Collecting conflict of interest (“COI”) disclosures has long been a compliance program best practice. Many organizations – particularly larger, publicly traded companies with international operations – require employees to disclose possible COI. More diligent organizations will go further and ask management (at a minimum) to disclose in writing any actual or potential COIs annually. Often it is a paper process. This is all well and good. But what happens next behind the compliance office curtain? How is the information compiled and processed? How are potential conflicts sifted out of all those completed forms? Is an individual employee’s disclosure information accessible in real time? Who can access the information? How is it updated?
Let’s imagine for a moment the traditional quasi-technical solution. Compliance collects and scans the completed annual paper disclosures into a file system within a database. Maybe they’re simply organized in a SharePoint site by date, or perhaps by name of the disclosing employee or the other party creating the conflict (i.e. giver of a refused gift, relative of an executive hired by the company, community board on which a manager is a director, etc.). Typically, these forms must be manually reviewed for any potential conflicts disclosed. Then many more FTE hours must be devoted to follow up and mitigation.
You want to know three things: (1) which employees have potential COI; (2) if these are true COI that require mitigation; and (3) whether mitigation was implemented and done promptly.
Or maybe these are electronic forms that avoid the headache of data entry. They are completed electronically, collected and stored in a database that is accessible and possibly searchable by only a few select staff in compliance, legal or perhaps HR. This is a better solution. However, no matter how disclosures are collected and stored, the management and data analysis process requires a lot of employee time and sweat.

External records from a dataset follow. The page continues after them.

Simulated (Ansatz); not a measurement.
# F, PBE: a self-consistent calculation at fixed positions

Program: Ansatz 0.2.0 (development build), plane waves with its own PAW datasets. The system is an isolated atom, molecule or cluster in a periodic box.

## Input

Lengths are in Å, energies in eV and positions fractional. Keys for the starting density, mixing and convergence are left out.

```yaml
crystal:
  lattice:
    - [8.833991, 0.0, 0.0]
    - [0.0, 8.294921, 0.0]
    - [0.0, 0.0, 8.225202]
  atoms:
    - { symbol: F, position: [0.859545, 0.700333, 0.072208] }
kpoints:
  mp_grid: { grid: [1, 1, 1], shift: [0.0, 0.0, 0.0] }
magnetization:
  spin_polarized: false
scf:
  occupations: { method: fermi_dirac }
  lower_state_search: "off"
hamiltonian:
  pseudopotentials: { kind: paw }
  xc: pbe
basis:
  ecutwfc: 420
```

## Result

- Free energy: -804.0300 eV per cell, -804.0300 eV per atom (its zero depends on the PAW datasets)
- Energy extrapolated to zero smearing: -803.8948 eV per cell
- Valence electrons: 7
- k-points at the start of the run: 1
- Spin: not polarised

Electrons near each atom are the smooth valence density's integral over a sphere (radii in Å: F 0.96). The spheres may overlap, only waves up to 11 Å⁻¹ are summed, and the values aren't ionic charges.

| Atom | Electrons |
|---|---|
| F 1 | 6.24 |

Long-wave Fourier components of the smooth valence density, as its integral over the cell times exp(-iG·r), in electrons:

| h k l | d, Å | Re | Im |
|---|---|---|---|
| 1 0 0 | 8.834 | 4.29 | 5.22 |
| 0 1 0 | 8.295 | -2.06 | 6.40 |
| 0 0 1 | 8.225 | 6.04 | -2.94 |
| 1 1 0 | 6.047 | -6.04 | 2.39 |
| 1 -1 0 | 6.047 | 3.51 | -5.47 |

Now think about the real purpose of collecting this data and how it can be used. The goals are disclosure and mitigation. You want to know three things: (1) which employees have potential COI; (2) if these are true COI that require mitigation; and (3) whether mitigation was implemented and done promptly. And you likely hope to do this with a simple automated solution to ensure disclosure capture, appropriate review, mitigation planning and completion of action items – all with a good documentation trail and minimal man-hours.
Next, visualize the perfect solution. You have technology that can, at its implementation, query every computer-enabled employee about COI. It can launch an annual COI questionnaire to management. And it can collect such disclosures from each new employee during orientation. All employees are in the database whether or not they had a COI to disclose because they all completed an e-questionnaire. Then any employee can update their COI disclosure with new information or a new COI at any time and it will automatically flag the file for review by the designated reviewer. That person will determine if the issue is an actual COI and if mitigation is needed. Next steps will be communicated directly to the disclosing employee outside of the system and documented in the software. Once mitigation is completed, the employee can log what was done in the database.
Then there is the issue of additional, periodic COI disclosures and updates – a questionable gift from a vendor; an employee’s sister who worked for a competitor has now quit her job. The best technical solution should allow an employee to update their COI disclosure online with a new COI or update, which would ping the reviewer to look it over and determine next steps.
Since compliance folks love sharing data, what if you could generate a variety of reports to manage these disclosures? For example - Who did/didn’t complete annual or new hire COI questionnaires? Which employees had something to disclose? Who had an actual COI? Which COI required mitigation? Was mitigation completed? What about integrating COI disclosures from different geographies, business units, year to year?
But most organizations already have too many separate databases. What if COI collection and mitigation reporting comprised just one component of a larger compliance management database? It can. Twenty-first century COI disclosure software can and should be capable of delivering on this wish list and more.